As Head of SESAR Industrial Support and member of the International Council on Systems Engineering (INCOSE), could you describe to us the fundamental elements in the construction, testing and validation of Air Traffic Control Systems?
The Air Traffic Control sector is characterised by two conflicting requirements: on the one hand, ensuring innovation of existing systems and procedures by applying new technologies and concepts, and on the other hand, respecting operational needs and, above all, the requirements of safety and continuity of a service that must be available 24 hours a day with high levels of quality. The balance between these two requirements is related to the recognition of"performance" as a a guiding element in the development activities. This allows one to direct essential elements such as operational safety and at the same time human factors - vis-à-vis users and operators of Air Traffic Control systems - but also more operational aspects that benefit from innovation, such as the increase in transport flows, the reduction in fuel consumption and impacts on the environment and also a decline in delays. These principles are reflected in concrete terms in construction, testing and validation activities through the strict application of certain system engineering processes, in particular those of architecture and of the formal management of validation requirements and results. This allows one to demonstrate the original performance goals through the various stages of design and development of the system components and lastly to verify the achievement of the expected results or, conversely, the appreciation of possible rejects.
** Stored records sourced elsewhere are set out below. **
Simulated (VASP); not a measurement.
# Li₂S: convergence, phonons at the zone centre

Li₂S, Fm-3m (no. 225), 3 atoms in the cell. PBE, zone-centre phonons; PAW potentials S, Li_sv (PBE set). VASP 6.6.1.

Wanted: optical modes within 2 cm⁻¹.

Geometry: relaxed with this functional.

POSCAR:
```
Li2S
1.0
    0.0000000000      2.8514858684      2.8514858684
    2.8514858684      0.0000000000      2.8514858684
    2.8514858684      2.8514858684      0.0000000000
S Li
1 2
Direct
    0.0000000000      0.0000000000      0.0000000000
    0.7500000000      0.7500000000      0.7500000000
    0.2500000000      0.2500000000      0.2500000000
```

To what extent are the traditional system engineering processes directly applicable to research and development in the domain of ATM?
The seven years of activities under the SESAR Programme have shown that, although one should always refer to consolidated system engineering processes, on the other hand, working to serve the ATM community requires traditional methodology to be brought into line with the specific aspects of the application domain and with the actual maturity level of research activities. This need for the standard principles to be adapted should not be viewed as a limitation of the success and potential of systems engineering in the field of Air Traffic Control. In fact, one of the golden rules in the implementation of systems engineering is the actual modification of standard processes based on specific needs within each application context. It is accepted that the lack of such flexibility gives rise to the risk of rejection of the methodology by its users and therefore the loss of the expected benefits and the frustrating waste of the associated investments.

The application of common methodologies, on such a large scale, for the definition and validation of systems within the framework of a vast European Programme such as SESAR, is a new element. What are the first results of this experience? What new aspects are there in the future Programmes?
To be absolutely transparent, the early days were difficult, mainly because of the originally proposed methodology - inspired by industrial development experiences in the field of defence and space - which introduced excessive complexity and rigour with regard to the actual level of maturity, the SESAR Programme's research activities and the fairly heterogeneous background of the ATM community. The close collaboration with the SJU and the SESAR Programme projects made it possible to gradually adapt the processes so as to find the right dose of methodology that allows one to draw the maximum benefit from investment in system engineering activities. The processes defined during these years now provide essential support to the management and control of the programme, in particular by providing guarantees on the quality of the results which need to be shared with others, such as the Deployment Manager and the European Commission. The intention of the SJU is probably to confirm the application of system engineering processes in the future SESAR 2020 Programme. The experience of recent years will be put to good use: lessons learned in the application of the methodology in the SESAR 1 Programme will, therefore, be the starting point for the SESAR 2020 Programme.

Since 2011, the SESAR JU has entrusted the leadership of one of the SESAR Reviews to ENAV, in the capacity of WP3 Leader. What do you think about the role of ENAV also in view of the new SESAR 2020 Programme?
ENAV, as leader of the group of SESAR projects that define, develop and test the validation platforms (Work Package 3), plays an extremely important role in SESAR within the scope of the system engineering activities. The platforms are, in fact, the meeting point (integration) between the new technologies and pre-existing systems. The platform development methodology guarantees quality and therefore has a direct impact on the validity of the results in the ATM research conducted within the Programme.
The attention brought by ENAV to the engineering processes is confirmed by the responsibility it bears in conducting the programme reviews which authorise the launching of validation campaigns, which are notoriously among the most resource-consuming activities in the life cycle of a project. These reviews are a typical example of the value added of system engineering processes: a limited investment to mitigate a risk with potentially critical effects.
In preparation for the SESAR 2020 Programme, ENAV is acting as a catalyst to confirm the need for a methodology that will embrace the activities in future projects. The transition towards the new programme is seen by ENAV as an opportunity to innovate certain processes, relying on the principle of collaborative engineering and facilitating the move from the culture of documentary support to one that gives prominence to the information content.